Reviewed and abecedaried by Victor Enns
As I left my cane and my doghair-enshrouded black wool coat on one of the chairs in my favourite bookstore, I looked forward to the task before me. Every Christmas I buy a hard cover book for every member of my immediate family, which is growing as children accumulate partners, though I haven’t had to buy Goodnight Moon for any grandchildren yet.
I need ten books, and buy twelve to leave a little room for last minute considerations as to which would be most appropriate for each family member, and maybe a little read for me. I have to go fairly late in the season because one of the rules is that I can’t read them before I hand them over. There is a no trade rule and I sign the flyleaf with a Christmas wish specific to each reader. Family members may select any hardcover on my shelves if they are home for Christmas, in exchange for this season’s gift. This year it cost me Jonathan Franzen’s Corrections in exchange for Cynthia Ozick’s Foreign Bodies. I was happy with the trade, thinking Franzen (whom I had read) could learn a few things about the precision and economy I was expecting in the Ozick.

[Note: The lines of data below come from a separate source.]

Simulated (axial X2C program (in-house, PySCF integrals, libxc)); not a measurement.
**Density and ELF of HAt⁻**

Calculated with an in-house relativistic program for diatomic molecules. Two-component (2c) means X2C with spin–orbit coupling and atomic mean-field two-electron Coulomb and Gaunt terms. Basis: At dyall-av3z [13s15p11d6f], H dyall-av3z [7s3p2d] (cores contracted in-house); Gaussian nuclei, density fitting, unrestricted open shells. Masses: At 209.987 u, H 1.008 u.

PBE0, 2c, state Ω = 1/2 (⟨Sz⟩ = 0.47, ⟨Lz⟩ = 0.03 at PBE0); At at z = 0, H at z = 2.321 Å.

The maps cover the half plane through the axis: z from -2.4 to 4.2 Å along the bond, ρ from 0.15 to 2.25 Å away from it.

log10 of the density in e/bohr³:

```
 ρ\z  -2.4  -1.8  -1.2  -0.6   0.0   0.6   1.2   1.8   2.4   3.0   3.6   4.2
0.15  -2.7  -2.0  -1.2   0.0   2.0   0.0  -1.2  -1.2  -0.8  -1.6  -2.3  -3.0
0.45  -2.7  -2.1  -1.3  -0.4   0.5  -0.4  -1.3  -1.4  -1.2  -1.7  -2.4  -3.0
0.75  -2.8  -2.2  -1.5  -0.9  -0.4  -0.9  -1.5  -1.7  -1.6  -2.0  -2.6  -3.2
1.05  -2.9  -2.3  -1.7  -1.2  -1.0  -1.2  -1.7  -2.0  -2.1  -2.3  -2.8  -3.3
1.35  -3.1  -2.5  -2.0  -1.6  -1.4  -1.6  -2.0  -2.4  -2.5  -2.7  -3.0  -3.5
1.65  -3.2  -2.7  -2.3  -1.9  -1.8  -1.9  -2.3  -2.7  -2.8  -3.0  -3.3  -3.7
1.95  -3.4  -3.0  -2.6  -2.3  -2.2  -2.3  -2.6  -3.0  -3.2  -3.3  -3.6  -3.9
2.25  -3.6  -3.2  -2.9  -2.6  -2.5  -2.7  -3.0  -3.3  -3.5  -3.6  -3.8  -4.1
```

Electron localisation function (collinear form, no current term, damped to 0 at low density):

After the children go home I am left with two books, Jane Urquhart’s Sanctuary Line and Michael Helm’s Cities of Refuge. Both come with handsome book jackets with yellow as a key colour carrying the now-ubiquitous Ancient Forest Friendly logo, and quotes from Ontario newspapers on the back. Neither has any prize short-list or win stickers to certify value for money on the front. The bicycle on Cities and the butterfly on Sanctuary both communicate a sense of fragility, and one would think the images were chosen for the potential appeal to target readers. It’s a man’s bicycle. I show my age by thinking bicycles have genders. (1) Reading the trades you’d think I’m one of the last ten men on earth buying and reading books, though I draw the line at joining book clubs.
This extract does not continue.